The Context: Phase 3 of a Custom Inference Stack

The message belongs to the tail end of a sustained development push that began with a user directive at [msg 11826]: "re-read relevant files, plan out C/CUDA high speed DDTree inference stack for Kimi K2.6 and 8x Nvidia PRO 6000 Blackwell." What followed was a multi-phase construction effort spanning hundreds of messages across a single long session.

The assistant had organized the work into a structured plan stored at plans/0001-ccuda-ddtree-engine-plan.md. This document served as the architectural blueprint and progress tracker for the entire engine. Phase 0 established the build infrastructure (CMake + CUDA 13 targeting sm_120), a binary container format called KDTR for sharing test data between Python and C++, and faithful numpy reference implementations of the DDTree algorithms. Phase 1 delivered three validated custom CUDA kernels: a GPU best-first tree builder, a tree-verify MLA-absorb attention kernel with visibility masking, and a greedy tree-accept kernel — all 27 tests passing bit-exact against references. Phase 2 produced a working MVP native engine implementing a full DeepSeekV3/Kimi-style MLA+MoE transformer in FP32, with RMSNorm, NeoX RoPE, SwiGLU, MoE routing with shared expert, KV cache with post-verify compaction, and the complete DDTree speculative decode loop wiring all three custom kernels.

Phase 3 — the phase being closed by this message — was the INT4 W4A16 group-quantized MoE path. The Kimi K2.6 model ships with INT4 quantized weights using a specific format: symmetric per-group quantization with a group size of 32, packing 8 nibbles per int32 along the input dimension. The engine needed to load, store, and compute with this exact format to be useful for real inference.

The Work That Preceded the Edit

In the dozen messages immediately before [msg 12084], the assistant executed a tightly coordinated sequence to validate and ship Phase 3. At [msg 12076], the INT4 path was tested locally on a 5070 Ti GPU, producing the critical validation: the engine's INT4 autoregressive output matched the INT4 golden reference token-for-token (24/24 exact, max logit diff 8.225e-06), and the DDTree greedy-exact invariant held with 8.0 tokens accepted per verify step. At [msg 12077], the full test suite confirmed no regression across all four model bundles (FP32 + INT4, two configurations each).
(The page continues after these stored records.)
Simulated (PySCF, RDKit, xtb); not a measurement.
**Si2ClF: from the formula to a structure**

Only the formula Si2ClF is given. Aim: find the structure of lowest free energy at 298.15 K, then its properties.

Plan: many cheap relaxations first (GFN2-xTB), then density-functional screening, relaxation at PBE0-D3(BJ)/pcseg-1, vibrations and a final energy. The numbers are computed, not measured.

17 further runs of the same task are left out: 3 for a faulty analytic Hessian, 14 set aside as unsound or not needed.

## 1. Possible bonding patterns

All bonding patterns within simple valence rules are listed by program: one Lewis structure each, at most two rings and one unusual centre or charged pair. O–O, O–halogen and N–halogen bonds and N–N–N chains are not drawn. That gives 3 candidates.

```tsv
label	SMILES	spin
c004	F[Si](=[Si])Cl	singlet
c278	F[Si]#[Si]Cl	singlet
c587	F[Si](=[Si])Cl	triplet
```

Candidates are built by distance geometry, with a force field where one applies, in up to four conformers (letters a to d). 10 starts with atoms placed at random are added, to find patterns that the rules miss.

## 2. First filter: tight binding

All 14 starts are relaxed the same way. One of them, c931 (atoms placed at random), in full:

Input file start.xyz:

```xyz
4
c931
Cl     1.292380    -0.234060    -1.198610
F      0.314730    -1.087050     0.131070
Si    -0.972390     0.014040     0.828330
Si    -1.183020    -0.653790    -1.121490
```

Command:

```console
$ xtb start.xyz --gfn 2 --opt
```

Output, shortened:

A deliberate decision was made at [msg 12078] about repository hygiene: the large regenerable model bundles (totaling ~9MB) were gitignored while the tiny kernel reference bundles remained tracked. The assistant reasoned that the trade-off between consistency and repository bloat favored keeping the repo lean, since the gen scripts could deterministically reproduce the bundles. This was executed at [msg 12079] with a commit message that meticulously documented every component of Phase 3.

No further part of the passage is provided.